"We don't murder. We kill."
That's Lee Marvin in Sam Fuller's The Big Red One (Warner, $26.99). And if you saw the filmmaker's 1979 war epic when it opened 26 years ago, you possibly remember that line.
The movie opens during World War I, and Marvin is stabbing a German to death - unwittingly, an hour after peace is reached. When he says that line later, the poignancy is chilling. You might also remember The Big Red One was Mark Hamill's first major film after doing Star Wars; and you would definitely remember Marvin, a sort of Sgt. Rock (the DC Comics war hero), seeming to do nothing, but hardened by the attrition that goes with war.
There's one other thing you might remember about this engrossing gem - for my money, the best war picture of them all:
It was botched.
It was not the movie Fuller wanted. He intended to shoot a war picture to rival the biggest, longest, most realistic and soulful ever made. It would be the culmination of his career. Before he was a god among movie fans and directors for tough little B pics like Pickup on South Street, before he turned to the movies in the '50s, Fuller fought in World War II as a member of the 1st Infantry Division - also known as the Big Red One. The movie would be autobiographical, a record of his experiences fighting across Europe. It would be his condensing of the war.

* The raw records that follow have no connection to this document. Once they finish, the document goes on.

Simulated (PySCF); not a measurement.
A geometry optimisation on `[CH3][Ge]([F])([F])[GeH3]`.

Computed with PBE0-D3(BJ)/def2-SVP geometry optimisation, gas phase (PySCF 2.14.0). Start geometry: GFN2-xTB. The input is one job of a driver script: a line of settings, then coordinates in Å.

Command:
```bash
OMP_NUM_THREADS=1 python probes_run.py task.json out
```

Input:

He asked the Lorimar studio suits for $12 million - a sizable budget in the late 1970s but not ridiculous, considering the scope and the subject. He received $4 million. His D-Day sequence, for instance, was trimmed to a few soldiers and one ship; compared to Saving Private Ryan, it's almost a public-access take on World War II. It was like an epic made by Europe-On-$10-A-Day.
Then things got worse.
The cut he turned in was more than four hours long. Lorimar chopped it to 113 minutes. It was released and forgotten. Fuller was a former newspaperman who understood the value of brevity. He lamented the picture's fate but accepted it and wished someday audiences would see the movie he made. When Fuller died in 1997, that possibility seemed lost. Rumors circulated of a full cut, but The Big Red One became the latest legendary coulda-been - a classic ruined by shortsighted execs.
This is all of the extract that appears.